You are viewing a plain text version of this content. The canonical link for it is here.
Posted to users@kafka.apache.org by yazgoo <ya...@gmail.com> on 2014/11/25 18:58:25 UTC

logging agent based on fuse and kafka: first release

Hi,

First I'd like to thank kafka developers for writing kafka.

This is an announcement for the first release of a file system logging
agent based on kafka.

It is written for collecting logs from servers running all kind of software,
as a generic way to collect logs without needing to know about each logger.

Home:
https://github.com/yazgoo/fuse_kafka

Here are some functionnalities:

   - sends all writes to given directories to kafka
   - passes through FS syscalls to underlying directory
   - captures the pid, gid, uid, user, group, command line doing the write
   - you can add metadata to identify from where the message comes from
   (e.g. ip-address, ...)
   - you can configure kafka destination cluster either by giving a broker
   list or a zookeeper list
   - you can specify a bandwidth quota: fuse_kafka won't send data if a
   file is written more than a given size per second (useful for preventing
   floods caused by core files dumped or log rotations in directories watched
   by fuse_kafka)

It is based on:

   - FUSE (filesystem in userspace), to capture writes done under a given
   directory
   - kafka (messaging queue), as the event transport system
   - logstash: events are written to kafka in logstash format (except
   messages and commands which are stored in base64)

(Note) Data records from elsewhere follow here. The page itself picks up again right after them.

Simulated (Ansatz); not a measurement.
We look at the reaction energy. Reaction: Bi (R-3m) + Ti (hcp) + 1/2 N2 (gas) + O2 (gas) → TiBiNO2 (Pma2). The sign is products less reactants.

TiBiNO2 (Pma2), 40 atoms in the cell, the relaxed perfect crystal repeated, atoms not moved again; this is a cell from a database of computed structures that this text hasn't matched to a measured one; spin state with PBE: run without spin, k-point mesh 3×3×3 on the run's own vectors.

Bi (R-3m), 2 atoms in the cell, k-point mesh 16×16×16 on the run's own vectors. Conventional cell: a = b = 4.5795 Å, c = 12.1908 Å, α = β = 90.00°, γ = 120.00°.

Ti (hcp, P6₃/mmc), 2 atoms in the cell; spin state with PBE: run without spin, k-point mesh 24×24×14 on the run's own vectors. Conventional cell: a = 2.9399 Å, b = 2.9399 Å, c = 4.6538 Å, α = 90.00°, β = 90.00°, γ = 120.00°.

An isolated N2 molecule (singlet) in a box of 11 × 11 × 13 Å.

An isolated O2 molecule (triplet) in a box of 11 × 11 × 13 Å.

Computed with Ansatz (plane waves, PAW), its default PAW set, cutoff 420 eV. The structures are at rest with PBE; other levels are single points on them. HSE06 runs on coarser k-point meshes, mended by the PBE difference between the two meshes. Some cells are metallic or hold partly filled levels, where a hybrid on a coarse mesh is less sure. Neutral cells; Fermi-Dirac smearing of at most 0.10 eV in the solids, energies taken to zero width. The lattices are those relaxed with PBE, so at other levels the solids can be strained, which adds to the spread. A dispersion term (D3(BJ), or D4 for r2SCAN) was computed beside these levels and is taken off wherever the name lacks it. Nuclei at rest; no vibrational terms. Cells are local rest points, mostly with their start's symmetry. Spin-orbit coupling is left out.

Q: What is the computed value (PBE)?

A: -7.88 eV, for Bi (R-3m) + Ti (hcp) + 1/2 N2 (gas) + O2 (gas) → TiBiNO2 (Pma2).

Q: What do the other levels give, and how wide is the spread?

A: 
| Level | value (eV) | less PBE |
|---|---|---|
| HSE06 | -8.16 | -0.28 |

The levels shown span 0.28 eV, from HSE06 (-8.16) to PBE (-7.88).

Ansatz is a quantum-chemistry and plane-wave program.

It is written in C and python.

Packages are provided for various distros, see installing section in
README.md.
FUSE adds an overhead, so it should not be used on filesystems where high
throughput is necessary.
Here are benchmarks:
http://htmlpreview.github.io/?https://raw.githubusercontent.com/yazgoo/fuse_kafka/master/benchs/benchmarks.html

Contributions are welcome, of course!

Regards

Re: logging agent based on fuse and kafka: first release

Posted by Neha Narkhede <ne...@gmail.com>.
Great. Thanks for sharing. I added it to our ecosystem
<https://cwiki.apache.org/confluence/display/KAFKA/Ecosystem> wiki.

On Tue, Nov 25, 2014 at 9:58 AM, yazgoo <ya...@gmail.com> wrote:

> Hi,
>
> First I'd like to thank kafka developers for writing kafka.
>
> This is an announcement for the first release of a file system logging
> agent based on kafka.
>
> It is written for collecting logs from servers running all kind of
> software,
> as a generic way to collect logs without needing to know about each logger.
>
> Home:
> https://github.com/yazgoo/fuse_kafka
>
> Here are some functionnalities:
>
>    - sends all writes to given directories to kafka
>    - passes through FS syscalls to underlying directory
>    - captures the pid, gid, uid, user, group, command line doing the write
>    - you can add metadata to identify from where the message comes from
>    (e.g. ip-address, ...)
>    - you can configure kafka destination cluster either by giving a broker
>    list or a zookeeper list
>    - you can specify a bandwidth quota: fuse_kafka won't send data if a
>    file is written more than a given size per second (useful for preventing
>    floods caused by core files dumped or log rotations in directories
> watched
>    by fuse_kafka)
>
> It is based on:
>
>    - FUSE (filesystem in userspace), to capture writes done under a given
>    directory
>    - kafka (messaging queue), as the event transport system
>    - logstash: events are written to kafka in logstash format (except
>    messages and commands which are stored in base64)
>
> It is written in C and python.
>
> Packages are provided for various distros, see installing section in
> README.md.
> FUSE adds an overhead, so it should not be used on filesystems where high
> throughput is necessary.
> Here are benchmarks:
>
> http://htmlpreview.github.io/?https://raw.githubusercontent.com/yazgoo/fuse_kafka/master/benchs/benchmarks.html
>
> Contributions are welcome, of course!
>
> Regards
>